A further slowing in growth
Headlines of impending Ueda nomination for BoJ Governor see volatile yen..
Friday was a busy day in terms of news flow, with a bumper Canadian employment report helping the CAD outperform and reports of a surprise appointment for BoJ Governor seeing a volatile yen. But overall it was a week that existed largely in the shadow of the prior Friday’s Payrolls and Services ISM surprise. US CPI on Tuesday is the near-term focus as we head into the new week.
The selloff in rates extended on Friday, with US yields up 4-8bp across the curve. Equities were largely directionless, the S&P500 managing a 0.2% gain but losing 1.1% over the week. In currencies, the US dollar was stronger, up 0.4% on the DXY to be 0.7% higher over the week, in both cases the gains largely coming at the expense of the euro.
In terms of the data flow, US Consumer Sentiment from the University of Michigan rose to 66.4 from 64.9 on the preliminary read, beating consensus for 65.0. That was the third consecutive increase and took the index to its highest level in over a year. The improvement was in the current conditions index, up to 72.6 from 68.4, helped by higher stock prices, while the outlook eased to 62.3 from 62.7. The key 5-10 years ahead series was unchanged at 2.9%, stuck in the middle of the range it has been in over the past couple of years. Also of note was revisions to CPI seasonal factors that pointed to a slower pace of inflation in Q2 and a faster pace in Q4 on the updated seasonal factors, challenging some of the apparent deceleration. On a 3m-annualised basis, core CPI is now running at 4.3% in December, versus the previous estimate of 3.1%.
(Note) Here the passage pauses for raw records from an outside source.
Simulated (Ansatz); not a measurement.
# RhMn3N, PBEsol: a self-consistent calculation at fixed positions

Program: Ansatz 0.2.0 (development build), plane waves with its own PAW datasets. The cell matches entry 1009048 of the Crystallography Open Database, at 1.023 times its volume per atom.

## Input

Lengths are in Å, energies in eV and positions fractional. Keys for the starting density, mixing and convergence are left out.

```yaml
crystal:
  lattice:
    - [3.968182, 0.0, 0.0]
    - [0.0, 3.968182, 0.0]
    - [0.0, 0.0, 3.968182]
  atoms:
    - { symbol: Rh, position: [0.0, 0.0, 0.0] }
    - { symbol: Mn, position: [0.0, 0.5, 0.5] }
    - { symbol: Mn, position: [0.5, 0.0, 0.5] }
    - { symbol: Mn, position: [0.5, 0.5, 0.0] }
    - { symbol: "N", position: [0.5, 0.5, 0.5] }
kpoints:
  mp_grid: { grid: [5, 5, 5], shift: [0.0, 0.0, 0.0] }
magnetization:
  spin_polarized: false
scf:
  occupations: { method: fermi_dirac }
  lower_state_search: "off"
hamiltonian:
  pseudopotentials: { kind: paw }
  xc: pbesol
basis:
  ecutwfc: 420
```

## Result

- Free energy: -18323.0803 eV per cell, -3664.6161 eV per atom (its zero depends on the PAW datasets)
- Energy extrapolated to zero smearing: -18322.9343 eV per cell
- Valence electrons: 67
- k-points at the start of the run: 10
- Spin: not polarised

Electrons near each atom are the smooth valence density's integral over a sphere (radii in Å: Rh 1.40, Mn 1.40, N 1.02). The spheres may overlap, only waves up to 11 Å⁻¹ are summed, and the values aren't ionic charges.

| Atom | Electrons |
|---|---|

There was cautious optimism from the Philadelphia Fed’s Harker, but nothing the jars with other recent Fed commentary. He said in an interview Friday that “we actually are increasing the odds — we can get a soft landing. That doesn’t mean we’re out of the woods.” Harker favours ‘a couple more 25bp increases to get above 5% before a pause, “ How much above five? We’ll see.”
Canadian Employment proved more market moving, surprising sharply higher in January. Employment rose 150k, where consensus was for just 15k and the unemployment rate remained at 5.0% (consensus 5.1%). Hourly wages growth did slow from 5.2% to 4.5% (consensus 4.4%), but the surprising strength in the labour market in January belied expectations for a slowdown in activity. The BoC guided in January that “ if economic developments evolve broadly in line with the MPR outlook, Governing Council expects to hold the policy rate at its current level.” While one labour market print doesn’t derail that assessment, it does add to the risk the BoC is not yet done. The CAD rose 0.8% against a generally weaker US dollar on Friday.
Elsewhere, the BoJ was back in focus. Reports on Friday evening Sydney time that Japan’s PM Kishida would select Kazuo Ueda, a professor and former BoJ board member, to be the next BoJ Governor saw some volatility into the yen. Deputy Governor Amamiya had firmed as the strong favourite, though reportedly did not want the role. The news initially saw USD/JPY drop around 1.3% to 129.81. An external appointment could be seen as boosting the odds of an end to YCC, though that initial move was almost entirely unwound, helped by comments from Ueda that ” under current circumstances, I believe it is necessary to continue monetary easing.” (See WSJ for more background on the reported nominee). Current Governor Kuroda’s two deputies are also set to be replaced in coming months, with the nominations for the three positions due Tuesday.
Rounding out the data flow, UK Q4 GDP was flat, as expected, following Q3’s 0.2% q/q decline, year-ended growth of 0.4%. That sees the economy skirt a recession (at least by the 2 consecutive quarters of negative growth definition) for now. China inflation data remained low by global standards and did nothing to warn authorities against keeping policy stimulatory. CPI rose to 2.1% y/y from 1.8%, in line with expectations. New loan growth and aggregate financing figures were strong, as they normally are at the start of the year, with an additional boost from the government’s encouragement to front-load credit extension to support economic growth. Lending to households remained subdued.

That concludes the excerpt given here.